If prices for the Oculus Rift, HTC Vive and Sony PlayStation virtual reality headset seem unrealistic for your budget, check out these five headsets that are powered simply by Android phones. Not only do you save hundreds of dollars on the headset itself, but you don't have to spend $1,000 (often more) on a new computer to power the higher-end VR devices.
You're probably thinking that I'm talking about those little boxes made of cardboard that are showing up everywhere. The cardboard viewers are okay, if you get them for free with your newspaper subscription. But they're not worth spending money on in the end. After all, they're made of cardboard.
But Cardboard—with a capital "C"—is something else entirely. It's the current Google standard for virtual reality applications, and more than two hundred manufacturers are making compatible headsets.
I've tried several dozen of these headsets, including all the top sellers and the best-reviewed models, and the ones below are the best of what's on the market today.
But before you buy, a word of caution. Google is updating its virtual reality platform in the next release of its operating system, Android Nougat. The new platform, called Daydream, will support headsets with better performance, better graphics, and a nifty new hand-held motion controller.
The new phones and headsets are due to start coming out this fall, though a couple of early models are already on the market. Google's main competitor in the mobile VR space, Samsung, is also rumored to be coming out with a new version of its Gear VR headset.
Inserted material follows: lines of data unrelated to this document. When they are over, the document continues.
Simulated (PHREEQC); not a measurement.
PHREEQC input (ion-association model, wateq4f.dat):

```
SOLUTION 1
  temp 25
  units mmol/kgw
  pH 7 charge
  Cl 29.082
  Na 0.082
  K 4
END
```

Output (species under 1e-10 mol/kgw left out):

Bottom line? Don't spend more money than you can afford, because anything you buy now will be obsolete very quickly.
Finally, a quick note about how good the virtual reality experience is on a mobile device. It's true that these headsets can't match the HTC Vive or the Oculus Rift in performance. The high-end headsets really do offer a superior experience, especially for large-scale and interactive virtual reality games. The mobile-based headsets, on the other hand, are best at 360-degree videos and casual games.
But casual games and VR videos can be a lot of fun. Plus, these headsets are much easier to use, lighter, and can be taken anywhere—there are no cables to tie you down. Let's take a look.
Leji VR Mini.
Best Cardboard replacement
If you got a little headset made out of cardboard and liked it, but wish it was a little more durable and comfortable, try the $13.50 Leji VR Mini. This is the headset that I reach for most often. It's cute, small, light, has adjustable lenses and a head strap, comes in five different colors and is super easy to use—just pull up your favorite travel app and drop your smartphone into the holder.
The main disadvantage of this headset is that it doesn't have a built-in button, and you can't touch the screen itself without taking the phone out of it. However, most travel apps are look-to-activate, so a button isn't usually needed.
If you want to use this headset with interactive games, however, you'll probably want to get it bundled with a remote controller.
Mattel View-Master VR. (Image courtesy Mattel.)
Best headset for kids
You can't go wrong with the Mattel View-Master VR. This colorful, sturdy device has a large, easy-to-find control button and comes with cute augmented reality "experience reels."
The downside is that there are no straps, it's too small to fit over glasses, the lenses are not adjustable, and those "experience reels" are just an expensive marketing gimmick—go to the app stores and download any of the thousands of free and low-cost virtual reality apps and videos, instead.
Buy it for just $17 on Amazon, or pick it up at your neighborhood Target or Walmart.
Goggle Tech C1-Glass. (Photograph by Maria Korolov.)
Best headset that fits in your pocket
If you want a headset that's smaller than a pair of sunglasses, check out the Goggle Tech C-1 Glass. It has no sides, top or bottom, but it's an easy way to quickly watch a virtual reality video or show off an app to a friend. Buy it for $25 from Amazon.
If you don't like this one, there are plenty of other folding, open-sided headsets to choose from, some of them starting at under $10.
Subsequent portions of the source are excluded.